A circuit protected by a 1,200A circuit breaker had reached the design maximum of 960A. With 20% headroom, no new loads were added. But with harmonics, power factor, and other contributing problems (e.g., poorly maintained mechanical gear boxes), the load crept up past 1,200A. The breaker didn't trip, but the power monitor triggered an alert. The alert allowed for time to fix several overload problems and schedule breaker maintenance. Wisely, you rented a breaker test kit and tested the breaker after maintenance. It performed flawlessly.

Due to a design oversight, the circuit recently acquired a total load of 1,250A, but the breaker didn't trip. What might be wrong?

Trying to save money via self-servicing this breaker yet again could prove costly to the facility and even lethal to personnel. Replace this breaker ASAP.

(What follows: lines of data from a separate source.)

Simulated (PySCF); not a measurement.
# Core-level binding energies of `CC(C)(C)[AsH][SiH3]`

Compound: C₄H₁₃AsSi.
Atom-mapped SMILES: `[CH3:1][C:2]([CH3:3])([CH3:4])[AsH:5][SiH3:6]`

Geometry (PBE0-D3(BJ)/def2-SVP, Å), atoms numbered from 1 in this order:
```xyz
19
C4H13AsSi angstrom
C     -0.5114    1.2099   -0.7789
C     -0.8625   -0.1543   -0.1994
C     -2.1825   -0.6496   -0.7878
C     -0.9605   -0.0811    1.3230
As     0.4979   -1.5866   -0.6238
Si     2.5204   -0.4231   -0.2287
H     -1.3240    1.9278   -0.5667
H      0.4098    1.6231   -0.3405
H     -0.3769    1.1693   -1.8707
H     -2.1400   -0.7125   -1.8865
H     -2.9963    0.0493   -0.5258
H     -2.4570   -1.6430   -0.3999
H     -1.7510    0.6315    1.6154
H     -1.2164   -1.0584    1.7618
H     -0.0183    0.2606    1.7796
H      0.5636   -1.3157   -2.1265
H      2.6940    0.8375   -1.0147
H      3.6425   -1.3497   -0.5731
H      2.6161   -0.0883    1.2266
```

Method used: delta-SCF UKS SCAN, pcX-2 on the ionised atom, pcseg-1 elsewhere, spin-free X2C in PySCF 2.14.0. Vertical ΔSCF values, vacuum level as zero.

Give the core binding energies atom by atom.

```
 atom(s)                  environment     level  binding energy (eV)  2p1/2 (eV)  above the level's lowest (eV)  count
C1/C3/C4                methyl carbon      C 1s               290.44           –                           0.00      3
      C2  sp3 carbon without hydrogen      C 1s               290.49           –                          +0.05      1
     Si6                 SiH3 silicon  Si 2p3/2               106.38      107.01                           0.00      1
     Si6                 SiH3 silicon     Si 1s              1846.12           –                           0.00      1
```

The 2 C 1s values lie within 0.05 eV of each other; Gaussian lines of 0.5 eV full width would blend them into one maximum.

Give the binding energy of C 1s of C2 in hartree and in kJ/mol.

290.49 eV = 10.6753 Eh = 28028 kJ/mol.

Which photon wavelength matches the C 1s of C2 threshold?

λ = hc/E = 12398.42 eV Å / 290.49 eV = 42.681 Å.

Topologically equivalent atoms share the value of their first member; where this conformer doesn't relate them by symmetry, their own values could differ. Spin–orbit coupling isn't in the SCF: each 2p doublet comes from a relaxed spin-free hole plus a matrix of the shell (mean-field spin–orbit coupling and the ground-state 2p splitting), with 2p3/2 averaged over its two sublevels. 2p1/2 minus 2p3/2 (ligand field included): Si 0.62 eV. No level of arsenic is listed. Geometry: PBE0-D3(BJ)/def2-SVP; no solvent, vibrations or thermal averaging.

The history indicates that the most likely cause of this repeat failure is lubrication error. That's probably an issue with all the other breakers. So the question you should be asking is, "What about all the other breakers?" The only reason you knew this breaker failed to open under overload was because your power monitor alerted you to the overload that was within the ampacity of the circuit.

A fault, however, can impose current far exceeding the circuit ampacity. You need reliable breaker protection when the fault occurs. A nonfunctional breaker in that condition sets the stage for disaster. Test every breaker, and review your breaker maintenance training and procedures.